EU urged not to fund coal mine project in Serbia
20 July 2011, EuObserver
A pending decision by the European Bank for Development and Reconstruction (EBRD) to pay €80 million for the expansion of Serbia’s largest coal mine has caused uproar among environmentalist groups and the local community.
The EBRD funding, due to be decided on next Tuesday in London, would allow the Serbian state-owned energy company EPS to purchase new extraction equipment for its expanding coal mine in the Kolubara basin, some 70 km south of Belgrade.
“Ironically they call the project ‘environmental improvement’ – but if it’s about extending pits and extracting lignite more efficiently, how is this helping the environment?” said Piotr Trzaskowski from the central and eastern European Bankwatch Network – an NGO monitoring how public funding is being used in the energy sector.
Serbia is already 70 percent dependent on coal to generate its electricity and more than half of the country’s electricity is produced in power plants based in the Kolubara basin.

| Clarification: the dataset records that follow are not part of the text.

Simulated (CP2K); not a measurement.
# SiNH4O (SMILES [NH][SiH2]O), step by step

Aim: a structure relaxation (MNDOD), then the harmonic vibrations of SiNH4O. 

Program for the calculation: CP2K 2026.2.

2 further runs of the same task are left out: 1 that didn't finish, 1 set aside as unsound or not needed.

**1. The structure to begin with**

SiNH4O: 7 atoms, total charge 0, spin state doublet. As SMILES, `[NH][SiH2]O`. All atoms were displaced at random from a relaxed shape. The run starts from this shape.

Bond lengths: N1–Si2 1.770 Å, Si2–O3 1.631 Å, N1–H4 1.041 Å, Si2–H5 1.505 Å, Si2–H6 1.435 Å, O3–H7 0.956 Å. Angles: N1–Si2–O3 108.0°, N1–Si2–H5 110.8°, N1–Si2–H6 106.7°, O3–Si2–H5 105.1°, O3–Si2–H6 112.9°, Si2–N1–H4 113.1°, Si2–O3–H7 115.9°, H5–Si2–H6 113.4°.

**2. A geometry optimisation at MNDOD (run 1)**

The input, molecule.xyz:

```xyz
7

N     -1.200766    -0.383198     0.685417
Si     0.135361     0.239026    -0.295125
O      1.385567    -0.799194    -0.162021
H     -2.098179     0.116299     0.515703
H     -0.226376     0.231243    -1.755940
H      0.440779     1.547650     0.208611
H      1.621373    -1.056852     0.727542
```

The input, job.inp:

“It is scandalous that having in mind the EU goals of making countries less carbon dependent, this project based on public money would finance the dirtiest of all energy sources and make Serbia even more dependent on coal,” Trzaskowski said.
The expert also noted that as it is a state-owned company, EPS is very close to the government, so the interests of the coal industry are much better represented in Belgrade’s policy-making apparatus than any cleaner and greener energy alternatives.
Meanwhile, state prosecutors launched an investigation earlier this year into the company’s mine managers at Kolubara. They were suspected of leasing equipment at vastly inflated prices and of selling coal cheaply to intermediaries, who then made significant profits selling it on to power stations.
A recent internal audit at EPS also revealed unjustified increases in expenditures to the benefit of private companies, according to a letter CEE Bankwatch wrote to the EBRD urging it to postpone its investment decision.
A similar call comes from the local community from Vreoci, a village set to be relocated in order for the mine to be expanded.
In a letter sent to the EBRD, the Vreoci villagers point to “corruption and misuse of funds aimed for relocation of the people in Vreoci, violation of the laws and the Serbian Constitution and delays in the implementation” of the relocation plan.
“People in Vreoci are confused, they live in uncertainty and in fear, as the media have produced a picture of their totally groundless opposition to relocation which is at the end endangering electric energy security and production of the electric energy in the whole Serbia,” the letter reads.
The villagers, set to stage a protest in front of the EBRD office in Belgrade on Friday, are particularly upset by the fact that the local cemetery is already being levelled down and exhumations are being carried out without the consent of the families. Heavy police presence has blocked access to the cemetery and church.
“Citizens are in fear that more then half of our deceased will be forgotten, not evidenced, not respected and excavated violently without right on exhumations and church ceremony,” they write.